Even
Mitt Romney, who in 2008 ran for president defending
No Child Left Behind, the federal law that vastly expanded Washington’s role in public schools, now says, “We need to get the federal government out of education.”
For a generation, there has been loose bipartisan agreement in Washington that the federal government has a necessary role to play in the nation’s 13,600 school districts, primarily by using money to compel states to raise standards.
But the field of Republican presidential candidates has promised to unwind this legacy, arguing that education responsibilities should devolve to states and local districts, which will do a better job than Washington.
It can seem like an eon has passed since George W. Bush aspired to be the “education president.” Mr. Bush’s prized No Child Left Behind law used billions of dollars of federal aid to compel schools to raise student achievement on standardized tests.
President Obama’s own signature education initiative, Race to the Top, similarly used federal money to leverage change that many Republicans had long endorsed —
charter schools and teacher evaluations that tied effectiveness in the classroom to tenure.
But now, the quest to sharply shrink government that all the Republican candidates embrace, driven by the fervor of the
Tea Party, has brought a sweeping anti-federalism to the fore on education, as in many other areas.
The question is whether states and local districts, without Washington’s various carrots and sticks, will continue to raise academic standards and give equal opportunity to traditionally ignored student populations.
“People want government money, they want higher standards, they want greater accountability,” said Chester E. Finn Jr., president of the Thomas B. Fordham Institute, a conservative-leaning education policy group, who was an education official in the Reagan administration. “None of those things in most places comes from local control.”

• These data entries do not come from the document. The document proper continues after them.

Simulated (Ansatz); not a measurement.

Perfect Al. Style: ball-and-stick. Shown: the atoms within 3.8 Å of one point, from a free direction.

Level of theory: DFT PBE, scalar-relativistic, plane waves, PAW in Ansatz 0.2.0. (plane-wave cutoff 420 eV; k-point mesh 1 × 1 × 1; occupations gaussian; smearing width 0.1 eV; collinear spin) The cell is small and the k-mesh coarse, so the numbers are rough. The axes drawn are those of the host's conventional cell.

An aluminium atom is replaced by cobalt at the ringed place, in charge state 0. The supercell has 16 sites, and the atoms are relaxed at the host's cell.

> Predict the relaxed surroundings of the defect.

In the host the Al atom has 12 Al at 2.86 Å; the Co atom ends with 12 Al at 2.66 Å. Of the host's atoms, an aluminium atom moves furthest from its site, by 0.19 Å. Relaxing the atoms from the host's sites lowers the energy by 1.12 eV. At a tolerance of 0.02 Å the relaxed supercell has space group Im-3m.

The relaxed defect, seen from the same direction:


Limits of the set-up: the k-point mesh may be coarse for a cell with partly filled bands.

So far, the candidates have not been specific about what a drastically reduced federal role would look like. Education has not become a major issue, and when candidates do address it, they tend to paint the Education Department with the same broad brush used to criticize Mr. Obama for what they see as government overreach on health care, Wall Street reform and the environment.
Tom Luna, the elected superintendent of schools in Idaho, said Washington’s oversight of education is different from health care or environmental regulations. The Education Department dispenses a large share of its billions of dollars to states and local districts on the condition that they uphold two pillars of national law — that students who are economically disadvantaged and students who are disabled get extra classroom enrichment.
“If you’re a conservative Republican like I consider myself,” said Mr. Luna, who is also president-elect of the Council of Chief State School Officers, “there has to be accountability for how those dollars are spent. We can’t send them to schools or states with no accountability.”
The change in Republican perspective is most noticeable with Mr. Romney and Mr. Perry, who earlier in their political careers supported No Child Left Behind. That 2002 law required states to show yearly progress in the number of students who were proficient in English and math, although it allowed states to measure proficiency in their own ways. Mr. Perry participated in a news conference heralding federal officials’ approval of the Texas plan for putting the law in place, providing $400 million for the state.
But today he complains of “unfunded mandates” in federal education laws that require Texas, he says, to spend more to meet the rules than it receives in federal dollars. He was one of four governors who refused to compete in Race to the Top, a grant contest that he called “a federal takeover of public schools.”
Margaret Spellings, the education secretary in the latter years of the Bush administration, said that before No Child Left Behind, when federal laws had few strings attached, many states showed little progress raising student achievement, especially for poor and minority students. “We tried that for 40 years,” she said. “The results were far from stellar.”